If a function $f:\mathbb R\to\mathbb R$ is $o(x)$ in a neighborhood of $x=0$, then it follows trivially that $f(0) = f'(0) = 0$.
Analogously, suppose a function $f$ is $o(x^k)$ as $x\to 0$, where $k$ is a positive integer. (That is, $\lim_{x\to 0} f(x)/x^k = 0$.) In this case, if $f$ is $k$ times differentiable at the origin, I can deduce that $f(0) = f'(0) = f''(0) = \cdots = f^{(k)}(0) = 0$. Is the $o(x^k)$ condition strong enough to show that these first $k$ derivatives actually exist? If so, how? If not, what is a counterexample?

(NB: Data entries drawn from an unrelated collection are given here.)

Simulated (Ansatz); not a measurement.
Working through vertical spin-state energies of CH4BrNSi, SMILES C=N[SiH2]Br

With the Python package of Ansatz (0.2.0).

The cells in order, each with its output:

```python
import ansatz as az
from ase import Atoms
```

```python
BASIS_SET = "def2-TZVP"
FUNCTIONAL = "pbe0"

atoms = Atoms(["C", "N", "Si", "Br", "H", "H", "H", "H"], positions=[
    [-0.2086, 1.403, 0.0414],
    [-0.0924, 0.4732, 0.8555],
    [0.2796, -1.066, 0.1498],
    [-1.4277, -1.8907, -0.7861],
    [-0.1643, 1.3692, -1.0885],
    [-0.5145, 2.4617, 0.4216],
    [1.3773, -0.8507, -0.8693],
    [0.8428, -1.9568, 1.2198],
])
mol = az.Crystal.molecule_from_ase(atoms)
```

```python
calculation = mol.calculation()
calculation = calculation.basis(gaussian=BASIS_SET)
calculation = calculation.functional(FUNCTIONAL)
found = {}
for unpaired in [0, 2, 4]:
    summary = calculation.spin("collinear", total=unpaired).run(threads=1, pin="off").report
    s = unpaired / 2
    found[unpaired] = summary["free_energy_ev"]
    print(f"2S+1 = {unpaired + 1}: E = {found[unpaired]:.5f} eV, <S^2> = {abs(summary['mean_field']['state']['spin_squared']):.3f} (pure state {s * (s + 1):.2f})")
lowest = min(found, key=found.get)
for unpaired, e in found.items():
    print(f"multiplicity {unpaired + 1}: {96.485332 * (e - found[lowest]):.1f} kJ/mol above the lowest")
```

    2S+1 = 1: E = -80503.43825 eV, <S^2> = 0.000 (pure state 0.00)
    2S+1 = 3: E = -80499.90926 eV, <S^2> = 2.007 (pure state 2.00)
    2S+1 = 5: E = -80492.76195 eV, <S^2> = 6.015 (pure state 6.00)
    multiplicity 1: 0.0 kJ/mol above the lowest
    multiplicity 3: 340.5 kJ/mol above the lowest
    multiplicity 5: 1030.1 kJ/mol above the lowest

If $f$ is assumed to have derivatives up to order $k$ in a neighborhood of $x=0$ then $f(x) = o(x^k)$ implies $$ f(0) = f'(0) = f''(0) = \ldots = f^{(k)}(0) = 0 \, . $$ This follows for example from Taylor's theorem $$ f(x) = f(0) + f'(0)x + \frac{f''(0)}{2} x^2 + \ldots + \frac{f^{(k)}(0)}{k!} x^k + h_k(x) x^k $$ with $\lim_{x \to 0} h_k(x) = 0$.
But for $k \ge 2$, $f(x) = o(x^k)$ does not imply the existence of $f^{(k)}(0)$, a counter-example is $$ f(x) = |x|^{k+1} \text{ times the characteristic function of the rationals} $$ which is only differentiable at $x=0$, so that $f''$ nowhere exists.